An all-time classic in the annals of American culture clashes. Entrenched Ivory Tower academics love the firearms, baby!
Like Karl says, noting the double-entendre potential of the pistol, she’s killing two storylines here with one stone. Or is she?
Elena Kagan said as a U.S. Supreme Court law clerk in 1987 that she was “not sympathetic” toward a man who contended that his constitutional rights were violated when he was convicted for carrying an unlicensed pistol.
Kagan, whom President Barack Obama nominated to the high court this week, made the comment to Justice Thurgood Marshall, urging him in a one-paragraph memo to vote against hearing the District of Columbia man’s appeal.
The man’s “sole contention is that the District of Columbia’s firearms statutes violate his constitutional right to ‘keep and bear arms,’” Kagan wrote. “I’m not sympathetic.”
That tidbit’s currently headlining on Drudge, along with her more recent outrageously outrageous declaration as Solicitor General that the Second Amendment “provides strong although not unlimited protection against governmental regulation.” Just one problem: She’s right. None other than Antonin Scalia, writing for the majority in the Heller decision, emphasized that “nothing in our opinion should be taken to cast doubt on longstanding prohibitions on the possession of firearms by felons and the mentally ill, or laws forbidding the carrying of firearms in sensitive places such as schools and government buildings,” etc, and that “[l]ike most rights, the right secured by the Second Amendment is not unlimited.”

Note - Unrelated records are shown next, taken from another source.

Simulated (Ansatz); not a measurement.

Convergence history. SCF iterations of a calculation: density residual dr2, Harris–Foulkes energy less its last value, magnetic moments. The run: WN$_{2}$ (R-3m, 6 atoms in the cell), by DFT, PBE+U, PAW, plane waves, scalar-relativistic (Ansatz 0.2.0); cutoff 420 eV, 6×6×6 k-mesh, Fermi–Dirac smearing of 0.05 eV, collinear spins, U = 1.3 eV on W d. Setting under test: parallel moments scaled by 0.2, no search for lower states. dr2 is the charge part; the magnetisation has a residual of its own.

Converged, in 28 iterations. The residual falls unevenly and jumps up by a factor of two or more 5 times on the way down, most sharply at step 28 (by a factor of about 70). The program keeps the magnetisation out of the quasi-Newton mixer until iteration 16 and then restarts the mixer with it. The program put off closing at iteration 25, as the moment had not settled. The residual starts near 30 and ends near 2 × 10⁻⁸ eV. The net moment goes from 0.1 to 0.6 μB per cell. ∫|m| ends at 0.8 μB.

That’s also why, like Ace, I’m not hyperventilating over the fact that she views the First Amendment as a balancing test between “the value of the speech against its societal costs.” She got ripped by the Supreme Court for arguing that, but I don’t know why: It is a de facto balancing test under existing precedent, with child porn, obscenity, “fighting words,” defamation, and a few other types of speech all deemed unprotected because they’re too harmful to society. The grilling at the hearings should zero in on how she does her “balancing,” not the fact that she’s doing it in the first place. After all, as Ace noted yesterday, even Sam Alito concluded that “crush” fetish videos should be bannable when he weighed the First Amendment pros and cons on his intellectual scale. Exit question for the nominee: How do you feel about “hate speech”?